But the situation in the real world when several computers read the same file at the same moment is very rare; therefore, the goal setting has rather little influence on the reading speeds.

Similarly, the writing speed is not much affected by the goal setting.


How well concurrent read operations are supported?

All read processes are parallel - there is no problem with concurrent reading of the same data by several clients at the same moment.

How much CPU/RAM resources are used?

In our environment (ca. 500 TiB, 25 million files, 2 million folders distributed on 26 million chunks on 70 machines) the usage of chunkserver CPU (by constant file transfer) is about 15-20% and chunkserver RAM usually consumes about 100MiB (independent of amount of data). 
The master server consumes about 30% of CPU (ca. 1500 operations per second) and 8GiB RAM. CPU load depends on amount of operations and RAM on number of files and folders.

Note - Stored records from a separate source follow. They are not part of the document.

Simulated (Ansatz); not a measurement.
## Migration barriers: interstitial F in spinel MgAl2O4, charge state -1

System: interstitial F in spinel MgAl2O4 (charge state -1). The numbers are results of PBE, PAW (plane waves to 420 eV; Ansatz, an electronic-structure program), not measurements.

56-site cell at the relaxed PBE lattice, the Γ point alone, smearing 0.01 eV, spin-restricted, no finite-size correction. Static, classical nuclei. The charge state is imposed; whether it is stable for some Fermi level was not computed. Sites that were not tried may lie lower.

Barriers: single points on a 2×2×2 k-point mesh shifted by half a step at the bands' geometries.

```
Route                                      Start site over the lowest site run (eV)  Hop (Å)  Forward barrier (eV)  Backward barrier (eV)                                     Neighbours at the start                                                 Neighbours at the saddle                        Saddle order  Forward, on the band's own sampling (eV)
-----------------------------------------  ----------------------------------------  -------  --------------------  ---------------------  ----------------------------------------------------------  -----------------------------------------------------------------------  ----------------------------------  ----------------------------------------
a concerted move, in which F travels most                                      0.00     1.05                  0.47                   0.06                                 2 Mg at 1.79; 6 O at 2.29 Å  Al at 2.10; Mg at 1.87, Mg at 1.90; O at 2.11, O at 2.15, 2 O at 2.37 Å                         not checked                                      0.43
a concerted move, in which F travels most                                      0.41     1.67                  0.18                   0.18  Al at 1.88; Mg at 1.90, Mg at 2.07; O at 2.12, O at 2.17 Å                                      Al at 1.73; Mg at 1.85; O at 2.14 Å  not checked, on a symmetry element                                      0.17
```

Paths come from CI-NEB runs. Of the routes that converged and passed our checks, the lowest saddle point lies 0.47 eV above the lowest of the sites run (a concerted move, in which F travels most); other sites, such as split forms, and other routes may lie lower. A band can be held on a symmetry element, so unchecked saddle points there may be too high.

Is it possible to add/remove chunkservers and disks on fly?

You can add / remove chunkservers on the fly. But mind that it is not wise to disconnect a chunkserver if there exists a chunk with only one copy (marked in orange in the CGI monitor). 
You can also disconnect (change) an individual hard drive. The scenario for this operation would be:


  • Mark the disk(s) for removal
  • Restart the chunkserver process
  • Wait for the replication (there should be no “undergoal” or “missing” chunks marked in yellow, orange or red in CGI monitor)
  • Stop the chunkserver process
  • Delete entry(ies) of the disconnected disk(s) in 'mfshdd.cfg'
  • Stop the chunkserver machine
  • Remove hard drive(s)
  • Start the machine
  • Start the chunkserver process

If you have hotswap disk(s) after step 5 you should follow these:
  • Unmount disk(s)
  • Remove hard drive(s)
  • Start the chunkserver process

If you follow the above steps work of client computers would be not interrupted and the whole operation would not be noticed by MooseFS users.

My experience with clustered filesystems is that metadata operations are quite slow. How did you resolve this problem?

We have noticed the problem with slow metadata operations and we decided to cache file system structure in RAM in the metadata server. This is why metadata server has increased memory requirements. 


When doing df -h on a filesystem the results are different from what I would expect taking into account actual sizes of written files.

Every chunkserver sends its own disk usage increased by 256MB for each used partition/hdd, and a sum of these master sends to the client as total disk usage. If you have 3 chunkservers with 7 hdd each, your disk usage will be increased by 3*7*256MB (about 5GB). Of course it's not important in real life, when you have for example 150TB of hdd space.

There is one other thing. If you use disks exclusively for MooseFS on chunkservers df will show correct disk usage, but if you have other data on your MooseFS disks df will count your own files too.

If you want to see usage of your MooseFS files use 'mfsdirinfo' command.


Do chunkservers and metadata server do their own checksumming?

Yes there is checksumming done by the system itself. We thought it would be CPU consuming but it is not really. Overhead is about 4B per a 64KiB block which is 4KiB per a 64MiB chunk (per goal).

What sort of sizing is required for the Master  server? 
The most important factor is RAM of mfsmaster machine, as the full file system structure is cached in RAM for speed. Besides RAM mfsmaster machine needs some space on HDD for main metadata file together with incremental logs. 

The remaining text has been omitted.